Drugs, Sex, and Murder in 1920s Tinseltown
So, What Happened?
There have been several suggestions for the murder of William Desmond Taylor, some more plausible than others.
The first possibility is that Charlotte Shelby killed Taylor. Her motive was that she could not afford to have her daughter deeply involved with a man — any man. Her alibi was contrived, and she spent the rest of her life paying the man who supported her alibi, to keep his mouth shut. On the other hand, the payments may have been to protect her daughter. Elements of this scenario may be true.
The second solution suggested is that Taylor was killed by a hitman hired by drug pushers to silence him. This proposal exists because none of the principals in the case can be easily pinned down as the possible killer. While an interesting theory, it may make too much of Taylor's protectiveness of Mabel Normand.
The third theory is that Mary Miles Minter killed Taylor, probably accidentally. This theory suggests that Minter sneaked out of her house after midnight. She went to Taylor's house, with the gun that she had used in her earlier bungled suicide attempt. She confronted Taylor with undying devotion, waved the gun in order to convince him that if he did not return her passion she would kill herself. The gun went off. Helpless, she tenderly positioned the mortally wounded Taylor, watched him expire, and returned home. Very likely Minter told her mother, and Charlotte devised the cover-up.
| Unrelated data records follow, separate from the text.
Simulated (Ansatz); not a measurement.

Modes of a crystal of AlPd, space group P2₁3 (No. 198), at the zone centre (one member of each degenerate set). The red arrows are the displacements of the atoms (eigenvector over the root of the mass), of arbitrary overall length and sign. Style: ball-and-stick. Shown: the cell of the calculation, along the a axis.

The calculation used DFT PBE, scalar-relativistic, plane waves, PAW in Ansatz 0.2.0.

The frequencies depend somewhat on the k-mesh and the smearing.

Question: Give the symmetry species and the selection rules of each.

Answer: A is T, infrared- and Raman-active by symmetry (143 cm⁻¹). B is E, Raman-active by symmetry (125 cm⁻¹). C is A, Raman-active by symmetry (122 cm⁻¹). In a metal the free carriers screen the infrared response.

This theory proposes that Taylor was not killed at 8:00 p.m. on Feb. 1, but shortly after midnight on Feb. 2. This proposition is consistent with some of the observations at the crime scene, as compromised and confused as it was.
Although the case has irrelevant issues (conspiracies, homosexuality, Taylor's past, and so on), this explanation seems to fit a straightforward interpretation of the facts. Coupled with the observation that District Attorney Woolwine and his corrupt successors all seemed to be covering up the likelihood of Minter as the killer, this seems to be a reasonable interpretation of the mystery.